What is an appropriate sample size when surveying billions of data points?
post by Blake (blake-1) · 2024-08-23T21:54:21.386Z · LW · GW · 1 commentThis is a question post.
Contents
Answers 3 Blake None 1 comment
I am surveying Internet web accessibility. We're hoping to draw big conclusions on how accessible the Internet is to people with disabilities. What is the appropriate sample size? We should draw in order to start making our grand conclusions?
I went down Google/Perplexity rabbit hole trying to figure out an appropriate answer. I am left with more questions than when I started, so I turned to the LW community.
Answers
FWIW, here is the best survey of ideas on sample size I found: https://cadcommunity.pbworks.com/f/what%20sample%20size.pdf
1 comment
Comments sorted by top scores.
comment by gwern · 2024-08-23T22:39:22.075Z · LW(p) · GW(p)
Since you mention 'billions of data points', but you say your goal is 'how accessible the Internet is to people with disabilities' where your sample size should be more like in the hundreds to thousands, you may need to seriously think about what the purpose of your survey is and how it is used. Planning sample size is the least of your problems.
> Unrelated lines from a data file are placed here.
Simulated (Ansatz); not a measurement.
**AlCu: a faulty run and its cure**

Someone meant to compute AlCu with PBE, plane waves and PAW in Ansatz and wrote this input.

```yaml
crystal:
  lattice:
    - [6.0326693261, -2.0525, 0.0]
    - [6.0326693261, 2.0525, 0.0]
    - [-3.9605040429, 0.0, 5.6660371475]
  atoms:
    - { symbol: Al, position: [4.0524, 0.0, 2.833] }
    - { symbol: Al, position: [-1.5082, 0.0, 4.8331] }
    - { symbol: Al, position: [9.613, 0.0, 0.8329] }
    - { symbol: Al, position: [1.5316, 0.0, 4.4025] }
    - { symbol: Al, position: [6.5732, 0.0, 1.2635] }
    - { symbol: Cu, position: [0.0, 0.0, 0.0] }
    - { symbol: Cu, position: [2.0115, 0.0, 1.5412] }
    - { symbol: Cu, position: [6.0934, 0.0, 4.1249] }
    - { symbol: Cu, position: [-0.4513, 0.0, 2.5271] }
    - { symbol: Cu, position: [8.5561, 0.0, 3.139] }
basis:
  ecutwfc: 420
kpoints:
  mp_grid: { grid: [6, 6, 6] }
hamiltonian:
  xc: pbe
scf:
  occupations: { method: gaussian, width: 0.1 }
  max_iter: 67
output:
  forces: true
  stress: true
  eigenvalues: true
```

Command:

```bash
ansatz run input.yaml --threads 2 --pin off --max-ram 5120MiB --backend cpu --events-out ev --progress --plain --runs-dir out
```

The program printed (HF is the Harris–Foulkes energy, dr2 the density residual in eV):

It sounds like you think you can just take some dataset like Common Crawl and crunch numbers about 'the top million domains' and come up with a conclusion like 'X% of the Internet is unusable' and you just need to know how many domains to analyze and can turn the crank and see what pops out with p < 0.05. But that's not the case. For datasets like this, you will find many parameters to be "statistically significant" as you are doing near-population-level analysis, where your sampling error is tiny and all your error will be the (unknown and usually impossible to measure) systematic error & bias which doesn't go away (although Meng 2014 is an interesting discussion of asking how much systematic error goes away when you are sampling a large fraction of the entire population). At scale, all your results may tell you is something about the many serious flaws and biases in these sorts of Internet datasets - they may be all we have, but one shouldn't fool oneself into thinking that they are any good. (As Cohen put it, a burning desire for an answer doesn't mean that a given dataset or survey methodology will be able to provide it.)